Born and raised in the United States, Noah and I are what you could call a typical American couple. But we also treasure our Hmong heritage and wanted to honor our families by following the tradition that has spanned many generations. Although we’ve been engaged for a year, we can’t get married until our families give their official approval and agree on a dowry. There is no guarantee this will happen.
According to tradition, I must be at my mother’s house when the groom and his wedding party arrive, even though I no longer live there. There is no church, no reception hall—the entire negotiation process and feast will take place at my mother’s house. And so, in a 1,600-square-foot rambler, my family is prepared to jam fifty to sixty people.
At 5 p.m., my groom arrives with his best man, or phib laj, and two negotiators, or mej koob. Then his family follows, and must ask if our family is refraining from having guests. After my family allows them inside, the mej koob sing a song to start the ceremony.
There are a number of things Noah and his relatives must offer my family so the ceremony can be recognized as an official wedding. First, the best man carries a basket on his back, filled with items that Noah’s mom woke up extra early to prepare: a boiled, whole chicken, uncooked rice, salt, and oil. There’s a blanket, which Noah carried like a child on his back. They also need to have a black umbrella and several cartons of cigarettes, which would traditionally be smoked during the negotiations—but that will not happen in my mother’s house, she would never allow it. If even one of these items is missing, the ceremony could be called off.
The groom and best man must bow down to my mom and each member of my family to show respect. I had never seen Noah try so hard to get it right.
Before any negotiations begin, we have dinner. On this night, it’s boiled chicken with tofu, broiled fish, and chicken stir-fry. After dinner, more members of Noah’s family are allowed to enter the home, including his father. As our relatives get to know one another, it is finally starting to feel like perhaps we can be one big happy family.

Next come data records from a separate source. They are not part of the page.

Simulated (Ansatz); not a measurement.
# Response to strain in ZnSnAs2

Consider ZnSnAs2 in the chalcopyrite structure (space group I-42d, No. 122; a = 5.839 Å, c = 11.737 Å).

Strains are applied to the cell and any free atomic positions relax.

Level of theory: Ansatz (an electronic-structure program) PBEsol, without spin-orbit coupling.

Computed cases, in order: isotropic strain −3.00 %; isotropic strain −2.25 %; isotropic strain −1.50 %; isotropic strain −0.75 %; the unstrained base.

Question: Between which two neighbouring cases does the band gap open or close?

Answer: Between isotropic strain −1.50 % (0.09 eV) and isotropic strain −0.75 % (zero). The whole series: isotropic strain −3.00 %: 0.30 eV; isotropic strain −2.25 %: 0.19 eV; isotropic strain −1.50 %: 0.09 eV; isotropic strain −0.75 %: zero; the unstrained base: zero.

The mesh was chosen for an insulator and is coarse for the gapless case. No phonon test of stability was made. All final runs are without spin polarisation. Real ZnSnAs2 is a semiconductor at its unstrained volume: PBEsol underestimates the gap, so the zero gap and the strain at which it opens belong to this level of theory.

Moments later, my mom and I are summoned downstairs, where about twenty male members of my family are waiting. My father, a Lao veteran who fought alongside the United States during the Vietnam War, passed away when I was a little girl, so these relatives are here to make certain that I am making a good decision and that my family is well-represented in the marriage negotiations. They grill me about my relationship with Noah. They want to make sure I’m not being tricked into marrying someone I don’t truly love. When they are convinced of my commitment, they ask me to leave. Then, they get additional reassurance from my mom.
By 8 p.m., everyone has agreed that Noah and I should be married, but that doesn’t mean we’re done. Now it’s time to talk money—the dowry.
This phase focuses around a coffee table in my mother’s living room, where two representatives from each of our families negotiate. It could take hours, or even days. It may sound old-fashioned, but this is an important part of Hmong tradition. The amount the groom’s side is willing to pay is an expression of appreciation to the bride’s parents for loving, caring for, and educating a young woman.
Before discussing the dowry, however, negotiators decide which members of my family will receive money and how much. This can range from a few hundred dollars to several thousand. It’s traditional to transfer the money wrapped up in cigarettes. When my family accepts the gift, I am officially a part of Noah’s family and my bridesmaid joins the party. She has been chosen for me by Noah’s family, just as they chose a best man for him. Fortunately, my bridesmaid is a woman very dear to me, Noah’s sister, Cheng Feng. She’s told to stay by my side and make certain I’m happy. We’re offered a toast to seal the deal.
And yet, for negotiators, it’s back to the bargaining table: they still have to decide a few more things, including how much my mom will receive in exchange for giving away her daughter, and the date and time of the wedding feast, a more formal celebration we’ll have next month for family and friends.
Several hours have passed, and I confess I’m starting to feel a little emotional. Our families still have not come to an agreement on these final things. My mother must act as both mother and father in these proceedings, and she has turned out to be a tough negotiator.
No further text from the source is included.